Fired Trump Adviser Tells Moscow Audience How Great Exxon CEO Would Be For Russia

Carter Page, kicked off the campaign because of his ties to Russia, says he's "personally excited" about the likely secretary of State pick.

Carter Page, a former foreign policy adviser to President-elect Donald Trump, said on Monday in Moscow that members of the incoming Trump administration have a “great enthusiasm” for strengthening U.S.-Russian relations, starting with Trump’s reported pick for secretary of State, Exxon Mobil CEO Rex Tillerson.

“I’m really personally excited about Rex Tillerson,” Page said during his presentation at the Russian government-owned Rossiya Segodnya International Information Agency. “Being awarded the [Russian] Order of Friendship, his [oil drilling] ventures in the Kara Sea and Black Sea, I mean the list goes on and on.”

The speech by Page, a global energy consultant who works closely with Russian state-owned companies, was carried live online by RT, a news outlet with ties to the Kremlin, and posted on YouTube. As a candid assessment of the incoming administration’s politics from someone with direct knowledge of them, his statements were remarkable for their divergence with Republican Party doctrine.

As Page skipped through slides (some below) unfavorably comparing former Secretary of State Hillary Clinton to Tillerson ― and showing how much closer the Exxon CEO is to Moscow ― lawmakers from his own party were not only expressing concern over Tillerson’s potential nomination but also over allegations that Russia deliberately interfered in the presidential election to benefit Trump. The president-elect has dismissed those reports by arguing that the CIA’s credibility was shot during the run-up to the Iraq war.

Carter Page

Page, too, dismissed the intelligence community’s findings. “They really need to show more evidence, because there’s nothing hard that pointed in the direction of Russia,” he said of the hacking. “I think it very well could have been a setup [by the Obama administration], and I’ve talked to IT experts who think this is a very serious possibility.”

After Trump dismissed evidence of Russian involvement in the hacking Monday, cybersecurity experts defended the CIA reports. James Lewis at the Center for Strategic and International Studies said that the evidence clearly pointed to the Russians. “No one expects Putin to burst into tears on national TV and confess. Ambiguity is normal in espionage, but there shouldn’t be any doubt.”

Page, a relatively unknown figure in foreign policy circles, was one of the Trump campaign’s earliest advisers. He proved controversial after it was reported in July that he had met with high-level Russian officials in Moscow, fueling rumors that he was serving as a conduit between the Trump campaign and the Kremlin. On that same trip, Page gave a speech condemning the United States and its NATO allies for what he called a “hypocritical focus on ideas such as democratization, inequality, corruption and regime change” in Russia.

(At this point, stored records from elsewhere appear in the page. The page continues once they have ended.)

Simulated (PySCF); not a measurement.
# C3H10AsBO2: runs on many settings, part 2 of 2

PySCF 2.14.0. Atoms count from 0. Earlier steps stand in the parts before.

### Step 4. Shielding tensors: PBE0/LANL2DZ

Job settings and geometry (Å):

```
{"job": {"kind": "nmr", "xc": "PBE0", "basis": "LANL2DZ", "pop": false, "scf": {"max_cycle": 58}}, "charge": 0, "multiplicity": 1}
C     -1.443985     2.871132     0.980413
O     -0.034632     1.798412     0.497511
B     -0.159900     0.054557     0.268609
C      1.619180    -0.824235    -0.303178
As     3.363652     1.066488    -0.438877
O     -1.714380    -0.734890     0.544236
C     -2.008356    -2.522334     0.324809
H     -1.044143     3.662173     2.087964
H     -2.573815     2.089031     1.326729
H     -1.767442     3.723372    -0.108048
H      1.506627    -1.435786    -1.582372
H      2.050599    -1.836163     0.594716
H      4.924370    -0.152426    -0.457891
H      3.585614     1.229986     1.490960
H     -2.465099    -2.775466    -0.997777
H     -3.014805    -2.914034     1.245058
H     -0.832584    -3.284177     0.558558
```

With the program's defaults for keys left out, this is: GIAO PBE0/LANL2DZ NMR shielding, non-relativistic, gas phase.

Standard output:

By September, Page had been kicked off the campaign’s advisory team. And while he denied Monday that he was “directly involved in the transition in any way,” he suggested that he retained a unique and thorough understanding of Trump’s worldview.

“I made a commitment not to talk about the internal work that I did at the campaign, but I’ve certainly been in a number of meetings with Trump, and I’ve learned a tremendous amount from him,” Page said in response to a question.

What Page did talk about was his vision for the United States and Russia to work hand-in-gIove, and for Putin and Trump to maximize their relationship.

“Talking with a number of colleagues and thought leaders in recent days, I think there’s a huge potential and a lot of specific ways we’ve been talking about, to help support both administrations,” Page said of Putin’s and Trump’s presidencies. He outlined “five strategic priorities that offer tremendous potential” for the U.S. and Russia.

Carter Page

Trump has yet to formally announce his pick for secretary of State. Though an announcement is expected Tuesday morning, reports Monday night said that Tillerson is his choice. If so, a rocky confirmation battle may be ahead. Already, the Tillerson possibility had faced pushback in the Senate, where Sens. John McCain (R-Ariz.), Lindsey Graham (R-S.C.) and Marco Rubio (R-Fla.) have expressed concern over a nominee with such close ties to Putin.

Under Tillerson’s leadership, Exxon Mobil Corp. acquired millions of acres of drilling rights in Russia. The company also partnered with Russia’s state oil company, Rosneft, to develop drilling operations in Siberia. With so many holdings in Russia, the 2014 U.S. sanctions imposed on Russian companies (including Rosneft) and officials involved in the annexation of Crimea cut deeply into Exxon’s potential profits.

Trump has said that lifting U.S. sanctions on Russia is something he’ll be “looking into.” Page said he met with executives from Rosneft during his trip this week.

“There are some forces in the septic tank in Washington who’ve been looking to hold us back,” he said of the Obama administration. But with Trump, “there’s a lot to be optimistic about, and it’s a reflection of the great enthusiasm you have from these individuals.”